Robinson enlisted on his 17th birthday, on July 17, 1943, much to his mother’s disapproval. She already had one son in the service. But he needed her signature. “She said, ‘Dan, you ought to wait a year. You think you’re a man, but you’re not. You’re a boy.’ And then she said, ‘Dan, I’d rather get a report that you were dead as to get one that you had been dishonorably discharged. You want me to sign the papers?’ And I said, ‘Sign the papers,’” Robinson said.

He spent 15 of his 33 months in the Navy moving wounded soldiers, prisoners and ammunition for Gen. George Patton, growing into the man his mother had wanted him to be and into a leader who would one day serve WCU as its football coach and the region as a state senator.

When the war ended, Robinson came home and enrolled at WCTC in the fall of 1946. He was 21. He also wanted to play football. It helped that a new football coach came calling. “Tom Young came down and talked with me,” Robinson said. “He gave me a scholarship. I had a scholarship and the GI Bill, so I had a little change in my pocket.”

Robinson remembers that while he and his fellow veterans acclimated to life as football players, some of their old military habits refused to die, much to the chagrin of their coach. “We were bad to play poker,” Robinson remembered. “And Coach Young absolutely did not want us playing poker. It drove him up the wall.”

Robinson wasn’t the only Navy man Young recruited. He also offered a scholarship to former Seaman First Class Boice Winchester ’50, from Brevard, who had played football at Brevard Junior College following his return from the Navy in 1946. Winchester had enlisted at age 18 and spent about two years stationed in Puerto Rico, patrolling the Panama Canal for German submarines.

Winchester, 92, who lives in Florida, said he was a more mature student having served in the Navy before attending college. He was almost 22 when he enrolled at WCTC. “Playing football was great,” he said. “I met a lot of guys who had been in the service and also played football.”

Winchester, who played half back, went on to earn a graduate degree in school administration from the College of William and Mary in 1961 and then spent about 22 years in Germany as an education administrator for the Department of Defense Dependents schools.

Bob Humphrey ’51, who lives in Franklin, Tennessee, also played on the 1949 team as a scholarship recruit, but he wasn’t a military man then. Humphrey had been a standout football player at Gardner-Webb University — he was inducted into that school’s Hall of Fame in 2000 — but he said he felt a bit inferior to the seasoned, hard-nosed players who had fought the Germans.

“They taught me to play rough and to go all out to win because that’s what they did during WWII, they were out to win the battle,” said Humphrey, 89, who played end.

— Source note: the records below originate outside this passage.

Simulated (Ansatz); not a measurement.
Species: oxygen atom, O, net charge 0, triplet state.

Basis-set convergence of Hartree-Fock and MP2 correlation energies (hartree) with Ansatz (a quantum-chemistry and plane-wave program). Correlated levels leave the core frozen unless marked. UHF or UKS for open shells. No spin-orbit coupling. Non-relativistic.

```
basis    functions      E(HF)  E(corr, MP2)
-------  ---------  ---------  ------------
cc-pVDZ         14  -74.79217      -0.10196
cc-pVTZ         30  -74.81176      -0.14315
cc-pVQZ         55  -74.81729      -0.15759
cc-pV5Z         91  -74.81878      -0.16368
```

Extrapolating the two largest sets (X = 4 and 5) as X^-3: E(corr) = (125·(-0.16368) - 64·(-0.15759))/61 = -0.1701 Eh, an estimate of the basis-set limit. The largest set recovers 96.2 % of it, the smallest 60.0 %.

After Humphrey graduated from WCTC, he joined the Air Force and spent four years, mostly in the states, in military transport service. Once out, he worked for General Motors Acceptance Corporation — the financial arm of GM — for about 42 years, retiring in 1997.

“I certainly appreciated those fellas, the veterans, and I wish that we could have stayed in touch,” Humphrey said. “There are a lot of times I think about them. It was a joy playing football with them.”

After Robinson graduated from WCTC, he coached high school football, then returned to his alma mater in 1956 to lead the Catamounts as their head coach for the next 13 years. “My record overall was so-so because we had the fewest scholarships in the league.”

Robinson said grouse hunting kept him alive during his stressful coaching tenure at WCU, an activity he had to stop because of his bad back. “When I got out there with that bird dog I didn’t have any stress,” he said. “I loved every minute of it.”

Robinson served as a Democratic member of the N.C. Senate from 1999 to 2002 representing District 29, helping to secure $98.4 million for WCU during Chancellor John W. Bardo’s tenure as part of a $3.1 billion bond issue.

Robinson lives with his wife of 57 years, Jean, near campus. He gets wistful thinking of his former teammates, most of whom have passed away. “Pee Wee Hamilton ’50 and I were roommates in graduate school. He was a whiz. He probably, pound for pound, was the best player on the field. Golly Moses, he was intelligent, he was courageous and he had skill. He had about a 250-pound blocking back in front of him who wasn’t afraid of the devil, Jack Arrington ’50. It was a good combination.”